On June 9, 1915, trustees of Masonic Lodge No. 170, H.C. Abbott, Dr. J.W. Hoover, and William B. Welch, paid owner Mary L. Huffstettler the sum of $1,400 for Lot 5 of Block 50.
In 1922, the site was occupied in some sort of structure. By 1924, the site was occupied by the Boy Scouts of America.
On August 22, 1924, Sapulpa Masonic Lodge No. 170 AF&AM, formed the Sapulpa Masonic Building Foundation for the purpose of building a new Masonic Temple at the site. Documents signed by trustees of Lodge No. 170, H.L. Snider, C.J. Wolfe, and F.R. Virden.
The new two-story brick temple was completed in 1925. The cornerstone reads, “Sapulpa Lodge 170 AF&AM, laid by G. B. Bristow, Grandmaster, April 20, 1925, A.L. 5925.”
Sidenote: A.L. stands for Anno Lucis (In the Year of Light) is a dating system used in Masonic ceremonial or commemorative proceedings, which is equivalent to the Gregorian year plus 4,0000.
The names of the contractor, builder, architect, and the cost of the building are unknown. Based on the valuation of the 1928 mortgage, the estimated cost was $80,000.
The Masonic Building Association secured an $80,000 first mortgage with the Colorado National Bank of Denver on June 1, 1928, and 5 ½ percent serial Gold Bonds were issued.
Masonic Lodge No. 170 used from 1925 until 1942, at which time they could no longer make the payments, the mortgage was foreclosed, and they lost the building.
Dances were held in the Ballroom from 1937 to 1940.
On December 18, 1942, The Liberty Glass Company/George Collins purchased the building from the Colorado National Bank of Denver, Colorado.
The building was then named the Collins Building and served as the Liberty Glass Company Office Building from 1942 until May 5, 1985, at which time the building was sold to RBC Exploration Company. During that time, Red Ball Trucking and the Tulsa-Sapulpa Union Railroad had offices in the building. Exploration Company. On October 20th,1988 RBC sold the building to BTT Company. On May 18, 1989, BTT sold the Building to Interstate Distributors.
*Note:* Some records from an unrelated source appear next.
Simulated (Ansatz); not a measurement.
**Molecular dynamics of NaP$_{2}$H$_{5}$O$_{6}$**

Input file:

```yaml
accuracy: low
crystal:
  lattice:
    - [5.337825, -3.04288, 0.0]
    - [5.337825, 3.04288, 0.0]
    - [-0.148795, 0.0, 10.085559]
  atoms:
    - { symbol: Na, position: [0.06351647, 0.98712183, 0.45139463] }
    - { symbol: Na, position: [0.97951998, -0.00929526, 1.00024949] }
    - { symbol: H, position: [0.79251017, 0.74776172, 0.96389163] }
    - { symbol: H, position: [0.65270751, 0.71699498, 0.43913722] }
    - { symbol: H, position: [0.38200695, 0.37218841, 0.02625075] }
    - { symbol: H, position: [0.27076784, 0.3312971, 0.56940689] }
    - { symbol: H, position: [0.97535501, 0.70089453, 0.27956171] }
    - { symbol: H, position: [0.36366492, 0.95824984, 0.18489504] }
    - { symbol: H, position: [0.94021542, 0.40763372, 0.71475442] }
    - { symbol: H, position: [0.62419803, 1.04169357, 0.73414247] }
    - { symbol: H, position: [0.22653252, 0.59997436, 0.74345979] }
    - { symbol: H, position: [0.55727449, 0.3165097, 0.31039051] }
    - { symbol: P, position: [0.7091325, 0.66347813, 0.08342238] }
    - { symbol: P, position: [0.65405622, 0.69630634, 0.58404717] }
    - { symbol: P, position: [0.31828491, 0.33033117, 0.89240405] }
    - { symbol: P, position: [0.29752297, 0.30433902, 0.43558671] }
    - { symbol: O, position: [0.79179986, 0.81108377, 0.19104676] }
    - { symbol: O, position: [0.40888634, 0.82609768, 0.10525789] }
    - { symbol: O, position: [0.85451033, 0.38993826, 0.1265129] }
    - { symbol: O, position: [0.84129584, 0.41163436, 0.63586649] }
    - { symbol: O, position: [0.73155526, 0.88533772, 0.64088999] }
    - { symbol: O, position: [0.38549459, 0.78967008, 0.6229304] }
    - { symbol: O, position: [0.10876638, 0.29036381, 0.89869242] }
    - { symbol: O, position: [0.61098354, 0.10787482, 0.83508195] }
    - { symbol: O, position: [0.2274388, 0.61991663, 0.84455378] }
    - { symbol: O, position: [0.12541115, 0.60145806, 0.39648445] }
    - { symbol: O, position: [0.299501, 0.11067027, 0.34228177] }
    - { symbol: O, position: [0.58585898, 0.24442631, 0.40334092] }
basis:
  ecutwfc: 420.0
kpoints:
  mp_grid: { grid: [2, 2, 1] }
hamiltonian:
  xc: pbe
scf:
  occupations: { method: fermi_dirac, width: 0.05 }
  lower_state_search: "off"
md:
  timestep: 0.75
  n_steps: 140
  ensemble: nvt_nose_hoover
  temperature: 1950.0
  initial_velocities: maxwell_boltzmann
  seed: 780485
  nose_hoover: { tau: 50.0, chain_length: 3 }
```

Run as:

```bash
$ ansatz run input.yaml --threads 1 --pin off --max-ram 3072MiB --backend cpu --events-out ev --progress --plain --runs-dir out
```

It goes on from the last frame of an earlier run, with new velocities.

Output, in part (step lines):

In late 1989, The Creek County Board of Commissioners reportedly bid $295,000 for the building. This attempted purchase was thwarted by then-District Attorney, David Young, who challenged the legality of the purchase without voter approval.
Subsequently, the Creek County Industrial Authority purchased the building for $218,000 and donated it to the County.
In 1993, an ad hoc advisory committee, composed of members from the county at large, as well as representatives of the Judicial and administrative offices of county government, appropriately named, the “Creek County Expansion Committee.” They were tasked with presenting a comprehensive plan to the Board of Commissioners.
Funding from private sources was utilized by the committee to pay for engineering, mechanical, and electrical studies. Remodeling began in 1995 for offices that were confined quarters at the Creek County Courthouse. The $400,000 remodeling cost was paid for by savings in the county’s general fund.
The sheriff at the time was Larry Fugate, who instituted an inmate work program, which provided inmate labor of work during the remodeling of the Collins building. It has been estimated that the program saved the Creek County taxpayers $60,000 on this project.
It was felt that it was better for these prisoners, who possessed needed skills, to be out working rather than sitting in jail “Where they cannot see the light of day.” There were a few inmates who decide to walk away, however, only non-violent offenders were chosen for the trustee work program.
There was one inmate who said the attraction of his wife “got the best of him.” The inmate returned to the county jail and turned himself in, “once the urges had been satisfied.”
The renovation was completed and a ribbon-cutting ceremony was held in 1996. The County commissioner, as well as the County Clerk, Treasurer, and Assessor’s staffs are housed in the Collins Building.
The building retains much of its architectural beauty with elegantly carved wood, marble, and terrazzo floors. The Ballroom is used for public and private events and is virtually the same as it was when it was first constructed with all its splendor.